As Pope Francis called for peace during his four-day visit to DR Congo last week, violence continued in the troubled eastern regions of the country.
He was visibly moved to meet with victims of mutilations and rape by armed groups in the east during the Wednesday of his visit to Kinshasa, where he told conflict victims “your tears are my tears”.
The same day, armed men, suspected to be members of the Allied Democratic Forces, killed seven people in a village in the eastern Ituri province’s Irumu territory. Combat between the M23 revolutionary army and state forces continued all last week.
On 4 February, the United Nations Humanitarian Coordination Unit in DR Congo said tens of thousands of people were “trapped in the clutches of armed violence” as rebel forces advanced.
The rebels have already taken several areas, including Kitshanga, a town of around 60,000 people, and Kirolirwe, leaving several thousand people to flee.
On Monday, protests broke out for a third day in Goma, capital of North Kivu in eastern DR Congo, with barricades in the streets.
Protestors called all last weekend for the Regional Force of the Community of East African Member States to take more serious action to stop the advance of the M23 rebels. They also felt the UN peacekeeping mission in DR Congo could be more effective.
However, in a more positive development, the heads of state of the East African Community met in Burundi last weekend to address the serious situation in eastern DR Congo that also risks provoking a conflict with Rwanda, accused by the Congolese of providing direct military support to M23 rebels.
The summit, attended by the presidents of DR Congo, Rwanda, Uganda, Kenya, Tanzania and Burundi, ended by calling for an “immediate ceasefire by all parties” and the withdrawal of all armed groups, including foreigners, from the east of DR Congo.

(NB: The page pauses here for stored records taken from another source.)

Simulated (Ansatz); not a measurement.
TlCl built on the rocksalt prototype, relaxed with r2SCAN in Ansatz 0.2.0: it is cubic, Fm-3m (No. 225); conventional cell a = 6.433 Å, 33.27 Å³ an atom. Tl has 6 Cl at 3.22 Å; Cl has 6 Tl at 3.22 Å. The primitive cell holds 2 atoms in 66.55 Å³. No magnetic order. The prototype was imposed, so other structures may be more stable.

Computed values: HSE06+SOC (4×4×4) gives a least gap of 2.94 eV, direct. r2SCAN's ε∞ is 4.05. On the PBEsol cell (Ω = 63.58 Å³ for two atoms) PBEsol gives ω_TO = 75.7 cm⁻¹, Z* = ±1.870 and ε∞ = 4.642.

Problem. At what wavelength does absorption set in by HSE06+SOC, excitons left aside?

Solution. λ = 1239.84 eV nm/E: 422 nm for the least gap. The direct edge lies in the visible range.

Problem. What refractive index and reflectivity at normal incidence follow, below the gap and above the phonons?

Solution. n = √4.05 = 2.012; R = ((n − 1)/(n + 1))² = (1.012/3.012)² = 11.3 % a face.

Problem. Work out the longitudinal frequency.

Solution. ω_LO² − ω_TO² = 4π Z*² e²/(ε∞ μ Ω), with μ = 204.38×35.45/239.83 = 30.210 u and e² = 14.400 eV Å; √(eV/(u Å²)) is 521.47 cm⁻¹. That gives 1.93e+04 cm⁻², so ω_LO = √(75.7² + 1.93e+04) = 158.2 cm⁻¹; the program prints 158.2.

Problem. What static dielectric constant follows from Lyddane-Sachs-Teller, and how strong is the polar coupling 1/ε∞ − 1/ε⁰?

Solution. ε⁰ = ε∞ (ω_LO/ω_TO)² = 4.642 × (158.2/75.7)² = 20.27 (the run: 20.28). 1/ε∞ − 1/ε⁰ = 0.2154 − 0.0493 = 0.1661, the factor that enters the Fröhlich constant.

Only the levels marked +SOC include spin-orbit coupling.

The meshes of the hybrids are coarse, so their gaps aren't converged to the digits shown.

At the end of the papal visit to DR Congo, Cardinal Fridolin Ambongo Besungu of Kinshasa said the visit had drawn the world's attention to violence in Congo and to “what the Pope himself called a silent genocide, a genocide no one wants to talk about”.
This is where people are slaughtered by militias fighting for or financed by those who want to control the country’s vast mineral wealth.